Welcome to JTC Inc.

Chaps: because if they had an ass, they'd just be called pants.

Monday, May 07, 2007

Time for another HR Card

It's been a while, so here you go, suckers:


You know what's funny? The majority of e-Moron and HR cards are inspired by real life events. THAT'S funny.

Saturday, May 05, 2007

Our 100th Post!

Well, we've now crossed the mythical barrier that so many other blogs fail to reach by making our 100th posting. To get to 100 posts, you need a certain blend of style, work ethic, humour, alcoholism and rugged good looks. Fortunately, we have all of these in abundance.

In no particular order, we'd like to thank:
- the internet
- God
- Moosehead
- Kilkenny
- The Leafs
- The Raptors (damn you, Nets!)
- our unintentionally hilarious co-workers
- assholes on the TTC
- the makers of Moleskin notebooks
- IKEA
- man made prisons
- Co-Habitational partners (CHPs)
- JTC cornerstone events
- the Y
- the T
- acronyms

By the way reader(s), do you remember back when people used to actually comment on our posts? I do. It was awesome. Please start that shit up again.

Thursday, May 03, 2007

Lunch: A Commitment I'm Just Not Comfortable With

About a month ago, I was invited to a work function. As I scanned the names of the people invited, I saw that a guy I went to university with was also included. I had no idea this dude worked at the same company I did (I just love corporations!), and I hadn't talked to him in the 8 years since I graduated.

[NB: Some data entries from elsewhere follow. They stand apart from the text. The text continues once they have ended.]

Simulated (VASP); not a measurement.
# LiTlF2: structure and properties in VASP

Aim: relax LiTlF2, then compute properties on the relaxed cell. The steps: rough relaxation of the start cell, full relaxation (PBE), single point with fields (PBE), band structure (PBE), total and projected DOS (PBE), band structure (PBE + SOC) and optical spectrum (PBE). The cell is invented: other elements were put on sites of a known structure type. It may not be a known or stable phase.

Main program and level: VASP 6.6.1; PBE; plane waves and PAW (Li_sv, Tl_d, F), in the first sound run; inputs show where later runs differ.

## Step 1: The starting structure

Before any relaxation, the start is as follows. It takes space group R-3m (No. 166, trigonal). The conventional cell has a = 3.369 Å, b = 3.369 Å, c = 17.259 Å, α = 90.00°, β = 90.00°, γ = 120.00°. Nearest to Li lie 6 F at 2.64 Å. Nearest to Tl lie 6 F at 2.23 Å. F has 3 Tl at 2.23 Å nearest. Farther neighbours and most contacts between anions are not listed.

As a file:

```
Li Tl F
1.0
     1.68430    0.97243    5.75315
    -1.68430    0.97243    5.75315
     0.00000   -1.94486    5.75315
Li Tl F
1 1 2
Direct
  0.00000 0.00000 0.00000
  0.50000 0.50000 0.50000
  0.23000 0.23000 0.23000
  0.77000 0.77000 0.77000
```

Feeling much more upbeat and social than usual, I thought I would write the guy an e-mail and ask him if he'd like to go grab a coffee. E-mails were exchanged, and a mutually convenient time was picked. Then, the guy bailed on the coffee the day of, stating that he was ill. Thinking perhaps that he really had no intention of wasting 30 minutes of his life with yours truly, I told him to re-schedule our appointment at a time that was good for him. Shocking as it may be to our reader(s), it appeared that this fellow decided that he didn't want to enjoy the social ecstasy that is experienced by those who get to hang out with me, as he never replied.

Fast forward to earlier this week, when the aforementioned work function actually happened. I bumped into the guy there, and he was all, "Hey! Sorry I never got back to you on the coffee! Actually - screw coffee! Let's do LUNCH!"

Beep, beep, beep - let's back this baby up a second. I was prepared to commit to a 15 - 30 minute coffee where if the conversation lagged, I could pick up my still steaming cup, and head back to work. (And by "work", I mean "surfing the net".) If a lunch goes south, you're completely fucking trapped. I mean, if the appetizers come, and this dude starts breaking out pictures of the wife and kids and droning on about some mundane shit, it's not like I'm going to pick up my bowl of soup, and say, "Let's do this again real soon!" as I'm walking out.

Shit. And the guy actually booked the lunch too. I think it's next week. I'm fucking terrified.

Wednesday, May 02, 2007

A Foreign Discussion on the Flu

So I woke up this morning feeling like shit, and my co-habitational partner asked if I was staying home.

CHP: “You’re not feeling well? What’s wrong?”
Coco: “Well, I think I’m hot blooded. Here - check it and see,” (passes over thermometer) “I got a fever of a hundred and three.”
CHP: “Come on baby, do you do more than dance?”
Coco: “What?”
CHP: “I’m hot blooded, I’m hot blooded!”
Coco: “Are you making fun of me?”
CHP: “Now it’s up to you, we can make a secret rendezvous.”
Coco: “Where – I don’t really feel like leaving the house.”
CHP: “Just me and you, I’ll show you lovin’ like you never knew.”
Coco: “You don’t understand – I really don’t feel like it. Because I’m hot blooded. Check it and see.”
CHP: “If it feels alright, maybe you can stay all night.”
Coco: “Well, I’m staying home from work today for sure.”
CHP: “Shall I leave you my key?”
Coco: “Sure, but I’ll be upstairs in bed, so when you get home, you’ve got to give me a sign, come on girl, some kind of sign.”
CHP: “Is my timing right? did you save your love for me tonight?”
Coco: “Yeah. I’m hot blooded, check it and see. Feel the fever burning inside of me.”